I think I am going to side with RonH on this one. I think that people may be mixing contrast, as pertains to resolution and MTF with saturation, or level intensity, which is a function of transmission. I have been guilty of that myself, and still do so occasionally. Some of this confusion is learned from the old CRT TV days. Do a Google search for contrast and brightness controls for CRT’s. They are actually labeled awkwardly and do not control what they claim to.
I do actually understand the difference in both cases
On a TV the "contrast" control sets the maximum white level (or more correctly the gain of a video amp which sets the maximum output level for a given input). The "brightness" control sets the black level (i.e the offset which just sets a black level signal to black on the display.

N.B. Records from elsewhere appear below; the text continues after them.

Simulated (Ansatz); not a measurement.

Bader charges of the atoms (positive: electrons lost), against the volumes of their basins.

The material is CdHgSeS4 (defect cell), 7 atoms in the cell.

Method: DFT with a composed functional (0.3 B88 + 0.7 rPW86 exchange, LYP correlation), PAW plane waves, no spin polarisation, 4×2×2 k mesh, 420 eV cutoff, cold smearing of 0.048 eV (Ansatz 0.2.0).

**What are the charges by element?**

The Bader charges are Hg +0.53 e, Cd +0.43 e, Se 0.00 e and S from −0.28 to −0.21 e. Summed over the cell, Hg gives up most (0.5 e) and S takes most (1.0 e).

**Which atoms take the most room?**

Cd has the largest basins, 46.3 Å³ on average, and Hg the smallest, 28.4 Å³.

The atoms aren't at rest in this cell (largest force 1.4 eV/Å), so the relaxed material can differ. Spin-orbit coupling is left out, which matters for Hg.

There are parallels in the optics world too.
Transmission == "contrast" control == setting the maximum white level (how bright can the image be).
Scatter == "brightness" control == setting the minimum black level (because scatter brightens the blacks)
The "true" contrast is really related to transmission/scatter (which is were veiling glare becomes apparent in a reduction of contrast in high light levels). But for a constant scatter it scales as transmission (which was my point above).
I really have to start a thread on Vubravitch's paper on bin design that ronh pointed us to: he points out that in daylight the bin's "efficiency" depends on only two things: the magnification and the transmission. Exit pupil, objective diameter and may other factors don't matter (so long as EP > eye's entrance pupil). Of course in real life how much bigger the EP is matters for other reasons but not in this ability to identify targets.
I think transmission is in general an under-rated factor by birders but good transmission at a reasonable price is easier to get today than ever before.
In all of these cases I'm assuming a "large" target so you are close to the zero of the MTF plot (i.e. at the highest values). Again for birders I can think of some cases (say a grating-like or a dotted or speckled or vermiculous pattern on a bird's plumage) which would move along the MTF curve and you'd start to see reduced contrast effects for high spatial frequency targets.
Just because a binocular will transmit 95% of 630 nm light does not mean the view contains that much light at that point (intensity or saturation). A view might contain only 2% light at, say, 500 nm and increase to 90% light intensity at 550 nm (again saturation) but the optics may only have enough resolution to display a blur of the average light color every 2, 5 or 10 nm depending on the resolvable angular width of the optics and the linear dimensions of the color transition. Resolution and contrast pertain to spatial relationship, or simply, how one space compares to other spaces of similar dimensions, 3 arc seconds or whatever size is the smallest to detect changes.
I think you misunderstand MTF and maybe are confusing spatial frequency with changing wavelength (frequency) of the light. That's not the case. The MTF doesn't imply any sort of wavelength resolution. These systems are linear and don't mix different colors. There is no binning into 2nm boxes. The MTF (which you usually measure at one wavelength though you can change to another value) says nothing about the change in MTF with wavelength which should change in a predictable manner though it may get worse in real life with multilayer coatings that aren't flat in frequency response. That would change the amplitude of the MTF. The width of the MTF should change with wavelength too.
The spatial resolution of a bin will vary by a factor of two over the visible spectrum. We just make a convenient fiction to quote a value (usually in the green about in the middle). It'll be 1.4 time higher at the red end and 0.7 time lower at the blue end. As theire all below the acuity of the eye it makes not difference to the user.